But that’s unconstitutional. One warrant cannot allow law enforcement to hack into thousands of computers wherever they are in the world. As law enforcement defended these blanket hacking warrants and pushed for federal rule changes to allow them—and as Congress stood by and idly let this rule change go into effect—we’ve been fighting in court to make sure that the Fourth Amendment’s protections don’t disappear as law enforcement begins to rely on hacking more and more.
And there are signs that courts are beginning to recognize the threats to privacy these warrants pose. Earlier this year, a federal magistrate judge in Minnesota found [PDF] that the warrant the FBI relied on in the Playpen case—the same warrant we were arguing against in Levin—violated the Fourth Amendment.

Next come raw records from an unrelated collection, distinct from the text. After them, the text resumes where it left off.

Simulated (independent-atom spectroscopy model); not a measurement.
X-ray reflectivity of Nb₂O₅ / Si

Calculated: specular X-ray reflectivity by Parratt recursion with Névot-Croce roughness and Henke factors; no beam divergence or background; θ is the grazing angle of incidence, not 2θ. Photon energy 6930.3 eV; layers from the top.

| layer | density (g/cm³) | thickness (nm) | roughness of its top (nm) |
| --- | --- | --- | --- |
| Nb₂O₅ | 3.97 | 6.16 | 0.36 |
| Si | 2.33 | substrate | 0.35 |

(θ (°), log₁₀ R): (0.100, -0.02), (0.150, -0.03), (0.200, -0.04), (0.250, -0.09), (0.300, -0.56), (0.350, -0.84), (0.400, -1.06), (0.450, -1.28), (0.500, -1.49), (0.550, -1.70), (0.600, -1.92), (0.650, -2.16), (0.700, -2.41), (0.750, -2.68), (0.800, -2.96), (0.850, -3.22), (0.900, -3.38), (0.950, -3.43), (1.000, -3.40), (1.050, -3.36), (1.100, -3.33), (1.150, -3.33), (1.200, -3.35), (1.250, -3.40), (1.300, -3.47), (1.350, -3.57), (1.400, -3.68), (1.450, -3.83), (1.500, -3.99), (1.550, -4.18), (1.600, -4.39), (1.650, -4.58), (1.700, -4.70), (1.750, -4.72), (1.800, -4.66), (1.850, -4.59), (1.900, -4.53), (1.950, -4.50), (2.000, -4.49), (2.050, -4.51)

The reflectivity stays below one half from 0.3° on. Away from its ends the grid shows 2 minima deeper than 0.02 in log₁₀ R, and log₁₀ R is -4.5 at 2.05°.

In the February report, Magistrate Judge Franklin Noel described how the government’s NIT fails the Fourth Amendment’s requirement that warrants describe a particular place to be searched, agreeing with arguments we’ve made to courts in other Playpen prosecutions. The warrant in this case fails to satisfy that requirement because, at the time the warrant was issued, “it is not possible to identify, with any specificity, which computers, out of all of the computers on earth, might be searched pursuant to this warrant,” Noel wrote.
He also explained how the warrant essentially flips the Fourth Amendment’s particularity requirement on its head, searching and then identifying specific computers instead of identifying specific computers and then searching them. “Only with [information gathered through the use of malware] could the Government begin to describe with any particularity the computers to be searched; however, at that point, the computer had already been searched.”
It’s encouraging that courts are beginning to agree with arguments from us and others that these warrants far exceed the Fourth Amendment’s limits on government searches.
As the Playpen prosecutions begin to work their way up to the courts of appeals, the stakes become higher. The decisions these courts reach will likely shape the contours of our constitutional protections for years to come. We’ve filed briefs in every appeal so far, and we’ll continue to make the case that unfamiliar technology and unsavory crimes can’t justify dispensing with the Fourth Amendment’s requirements altogether.